What Mr. Cross didn’t teach us
MY HISTORY TEACHER in high school was a good man, but we sure didn’t learn much in his class. We read about Brown vs. Board of Education, but not that its roots were in Mendez vs. Westminster, the landmark 1946 case that ended segregation in Orange County schools. Heard about the Depression -- but not about how local police and sheriff’s deputies brutally repressed a strike at a citrus grove just down the road from Anaheim High. Learned about Orange County’s German settlers, Disneyland, even the rise of our peculiar conservatism -- but nothing about Latinos, despite our school being more than 75% Latino.
I don’t hold anything against Mr. Cross, though. More than likely, he didn’t know Orange County history either -- not because my teacher was ignorant but because the county fathers did their darndest to wipe its official narrative clean of Mexicans.
They’re still at it. Earlier this week, organizers for Huntington Beach’s Fourth of July parade -- one of the largest west of the Mississippi -- considered an application from Sandra Robbie. The Orange County native has for several months crisscrossed the country in a Volkswagen bus nicknamed “The Magical History Tour” to teach children about Mendez vs. Westminster. Riding shotgun was Sylvia Mendez, the namesake plaintiff.

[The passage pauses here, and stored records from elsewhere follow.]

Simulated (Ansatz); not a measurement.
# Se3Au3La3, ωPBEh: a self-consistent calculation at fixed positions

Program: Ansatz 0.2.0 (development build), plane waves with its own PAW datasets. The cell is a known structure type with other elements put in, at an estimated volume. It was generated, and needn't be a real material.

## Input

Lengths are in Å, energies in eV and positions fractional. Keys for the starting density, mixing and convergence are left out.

Mendez’s parents sued the Westminster, Santa Ana, Garden Grove and El Modena school districts after Westminster officials denied her and her brother entry into a whites-only school while admitting their lighter-skinned cousins. During the trial, school administrators argued that Mexican students were intellectually inferior to their white peers and thus unworthy of better school conditions.
The Mendez family won in federal court and on appeal to the U.S. 9th Circuit Court of Appeals, ending school segregation in Orange County. The case also inspired California Gov. Earl Warren to make its mandate state law, a precedent that played a key role in his Supreme Court ruling on the more-famous Brown vs. Board of Education when he was chief justice almost a decade later.
Including Mendez and Robbie, who produced an Emmy-winning documentary about the case, in the Huntington Beach festivities seemed a natural: local history, an orange VW bus and a living, breathing legend. But parade organizers rejected their application.
The main reason, according to a parade spokesperson, was that the women “didn’t have enough entertainment value,” a risible assertion considering this year’s guests include such Tinseltown icons as Jacklyn Zeman and Justin Chon. More shocking, however, the same spokesperson told reporters that Robbie’s application “was more about this woman’s self-promotion.” Parade organizers later reconsidered the request but still insisted that “The Magical History Tour” be “more fun.”
And so goes Orange County’s Latino history -- not only is it deemed insignificant, but anyone trying to promote it better shake their bom-boms while they’re at it.
It’s not surprising, however, that Huntington Beach parade organizers dismissed Mendez vs. Westminster so easily. To allow the “The Magical History Tour” bus would acknowledge Orange County’s sordid past with its Mexicans -- and the subsequent erasure of them from the history books.
Orange County’s relationship with its Latino roots is superficial at best. Half of the cities feature names in either Spanish or Spanglish, and every other new cul de sac in ritzy South County seems to be called Las Flores or Coto de Caza. Yet Latinos only rate a mention in county history when talking about the Mission San Juan Capistrano and the romanticized Spanish settlers of California. Iconic moments in county history -- the Great Flood of 1938 (which killed 38 people), the Citrus War of 1936 -- get short shrift, if any mention, because most of the protagonists were Latinos.
What passes for the best overall account of Orange County --”A Hundred Years of Yesterdays: A Centennial History of the People of Orange County and their Communities,” written by a collective of local historians -- devotes three sentences to Mendez vs. Westminster and not a word to the Citrus War or the Great Flood.
Even worse, a history timeline on the Orange County government website makes no mention of Latinos; instead, it highlights the county’s “colorful pageantry of human history” by noting the opening dates of Fashion Island, South Coast Plaza and Disneyland.
It’s telling that a Mendez sibling had to find out about the significance of her family’s case outside of Orange County. Sylvia’s younger sister first read about it while studying at UC Riverside in the 1970s, in a book by the great progressive historian Carey McWilliams. It’s become a cause celebre in Orange County classrooms in this century -- there is even a middle school named after Sylvia Mendez’s parents, Gonzalo and Felicitas -- but only because of the indefatigable spirit of septuagenarian Sylvia.
I’m betting Huntington Beach will eventually allow Mendez and Robbie’s bus to cruise the city’s parade route, only because these patriots already sparked a well-deserved controversy.
Regardless of what happens, though, consider this incident a clarion call for Orange County. Those footsteps you hear are the march of Latino O.C.’s ghosts scrambling to the forefront, resigned to the barrios of history no more.